Is that really "endorcing" a product? I think not, and they should be allowed to be showcased and recognized for their achievements. And if they don't already, the company that uses the athlete's image should pay into a fund for the USOC as a whole, or the governing body of the sport of the featured athlete.

BKDad
03-01-2006, 01:23 PM
Even the various National Governing Bodies have their own rules about what you're allowed to keep.

Unless the NCAA has changed their rules, Olympians who qualify for a medal bonus have to turn them down in order to maintain their NCAA eligibility. If you look back, there's at least two former Olympians who accepted the bonus and gave up one or more years of NCAA play.

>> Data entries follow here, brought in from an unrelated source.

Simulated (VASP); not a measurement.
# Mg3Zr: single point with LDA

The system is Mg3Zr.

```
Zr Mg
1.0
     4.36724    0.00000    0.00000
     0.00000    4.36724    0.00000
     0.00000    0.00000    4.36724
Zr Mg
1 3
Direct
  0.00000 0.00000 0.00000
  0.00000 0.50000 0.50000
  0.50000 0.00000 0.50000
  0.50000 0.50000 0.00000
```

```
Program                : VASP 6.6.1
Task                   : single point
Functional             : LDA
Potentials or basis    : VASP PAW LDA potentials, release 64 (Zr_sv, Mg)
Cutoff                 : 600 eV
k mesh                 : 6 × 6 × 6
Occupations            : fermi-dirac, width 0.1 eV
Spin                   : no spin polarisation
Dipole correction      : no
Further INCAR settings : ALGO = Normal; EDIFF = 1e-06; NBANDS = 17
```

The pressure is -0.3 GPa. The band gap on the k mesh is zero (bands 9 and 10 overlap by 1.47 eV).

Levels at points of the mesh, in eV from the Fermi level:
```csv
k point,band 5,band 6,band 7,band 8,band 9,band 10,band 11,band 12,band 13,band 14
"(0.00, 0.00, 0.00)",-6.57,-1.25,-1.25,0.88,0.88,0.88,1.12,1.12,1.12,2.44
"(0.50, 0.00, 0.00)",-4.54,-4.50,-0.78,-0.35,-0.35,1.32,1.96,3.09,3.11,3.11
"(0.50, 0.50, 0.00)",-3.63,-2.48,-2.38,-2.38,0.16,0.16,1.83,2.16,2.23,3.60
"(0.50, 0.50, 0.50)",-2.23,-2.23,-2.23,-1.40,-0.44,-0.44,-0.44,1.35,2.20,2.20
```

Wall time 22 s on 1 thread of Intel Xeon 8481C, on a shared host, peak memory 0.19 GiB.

The NCAA can't have athletes who represent the NCAA in the best and most visible ways gain financially.

Puck Swami
03-01-2006, 08:50 PM
It makes you wonder why - perhaps with opening the games to the professional NHL players - there seems to be a big debate going on that the Olympic spirit is lost on the millionaire "professional" athlete v. the amateur college kids of the 1980's "miracle" team. The magic spark seems to be lacking on both USA teams ...is it "been there, done that" with trying to revive the 1998 glory for the women??? the "mature" leadership of the Men's team didn't seem to get results either. Has the commercial sponsorship/perks detracted from the pure athletic competitiveness spirit so its just big business

Don't buy that mythology. Money has alsways been part of the Olympics for 3000 years! Even the Ancient Olympics had huge prize money for victors, given out by Greek City States. In the modern Olympics, the whole point of Pierre de Coubertain's "amateurism" was to keep working class people out of the games and keeping the competition for rich people who could afford to train and didn't need to work.

Flash forward to the post-WWII era, as The Soviets were state sponsored professionals playing in the Olympics, skating 11 months of the year together as bogus 'army officers'. Yes, the Americans were lucky enough to beat them once in 1980, but mostly, we got drilled by them, as did everyone else, incluing the NHL all stars. Even the US team that won in 1980 had four players that had played pro hockey (including Mike Eruzione, who played in the IHL after BU) as an 'amateur' (as long as his 'payment' was handled as a corporate internship rather than a direct payment to him.

My point here is that "amateur" era is over, long over - and that toothpaste is out of the tube and it's not going back in. Juan Antiono Samaranch was smart enough to end the charade of amatuerism and let the best athletes compete, regardless of where they get funded, and the Olympics is better for it.

Nostalgia makes people misty for the good old days when people played "for the love of the game" but I really don't think those days ever really existed. Today, people decry commericalism but forget that these Olympic sponsorships and TV revenues enable so many marginal countries to compete that never would have been able to be part of the Games before these big money programs existed. Without commerical involvment, there would be no Olympics - they are simply too big and too complex to run without the money.

Hux
03-02-2006, 02:35 AM
Flash forward to the post-WWII era, as The Soviets were state sponsored professionals playing in the Olympics, skating 11 months of the year together as bogus 'army officers'. Yes, the Americans were lucky enough to beat them once in 1980, but mostly, we got drilled by them, as did everyone else, incluing the NHL all stars.

Don't forget that the US also beat them in 1960.